What riles consumers the most is when their data is blatantly repurposed. By that I mean when a customer provides information (knowingly or otherwise) that is then used in a way that is perceived to be outside of their expectations. This commonly involves a third party who purchase data from an organisation who originally collected it.
One such example is when insurance providers sell claims data to legal firms who then contact the claimant in an attempt to encourage them to instruct legal action. This represents a breach of trust and as I speak the government is pushing through legislation to make this practice illegal.
The online advertising model is built upon a foundation of customer data collected using cookies. Retargeting consumers based on their browsing history divides opinion between those that feel their privacy is being invaded and those that see relevant advertising as a positive step in the evolution of more personalised internet use.
The majority of consumers fall into the former category and dislike the sense of being watched online. Targeting too well can do more harm than good in many cases and brand perception can be one of ‘desperation’ and ‘covert’.
Both the insurance and online advertising examples provide a lack of clarity for the customer of the value that they are getting from use of their data. There isn’t a clear exchange, with only perceived value existing for the brand.
In these cases, the brand could do more to offer value to the customer. For example, asking for permission and incentivising a policy holder by providing free legal cover or retargeted adverts carrying an exclusive offer.
Many brands are focussed on converting a quick sale. While some would argue this model is suitable for homogenous products like insurance and utilities (after all we are increasingly a nation of loyalty through apathy in these sectors rather than brand engagement) the best brands recognise the lifetime value of their customers and target incremental gains through repeat sales, upsales and sales to customer networks as a result of brand advocacy.

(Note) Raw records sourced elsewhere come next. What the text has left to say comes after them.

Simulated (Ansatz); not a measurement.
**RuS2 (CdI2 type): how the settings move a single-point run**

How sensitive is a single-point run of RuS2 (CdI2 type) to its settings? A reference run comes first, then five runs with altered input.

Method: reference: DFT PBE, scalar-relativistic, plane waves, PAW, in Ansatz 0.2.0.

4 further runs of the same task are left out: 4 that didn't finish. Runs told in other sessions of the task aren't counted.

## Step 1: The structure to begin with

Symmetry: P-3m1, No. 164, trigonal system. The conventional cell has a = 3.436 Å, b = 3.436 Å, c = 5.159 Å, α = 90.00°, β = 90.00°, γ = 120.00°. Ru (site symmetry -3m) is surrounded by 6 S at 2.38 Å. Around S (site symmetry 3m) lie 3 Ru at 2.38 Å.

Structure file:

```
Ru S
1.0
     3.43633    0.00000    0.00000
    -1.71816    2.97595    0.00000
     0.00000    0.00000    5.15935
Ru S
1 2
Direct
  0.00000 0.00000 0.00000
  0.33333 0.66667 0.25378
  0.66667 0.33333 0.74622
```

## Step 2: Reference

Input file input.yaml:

The message for brands is clear. The big data world is laden with insight-driven value and it’s important to recognise the partnership that exists between brand and customer. If handled well, the value can grow on both sides - but the onus is on brands to manage their pursuit of data-driven sales with transparency and customer-centric messaging.
By openly recognising the value of consumer data and sharing the rewards, data can provide the foundation of a beautiful, long-lasting relationship.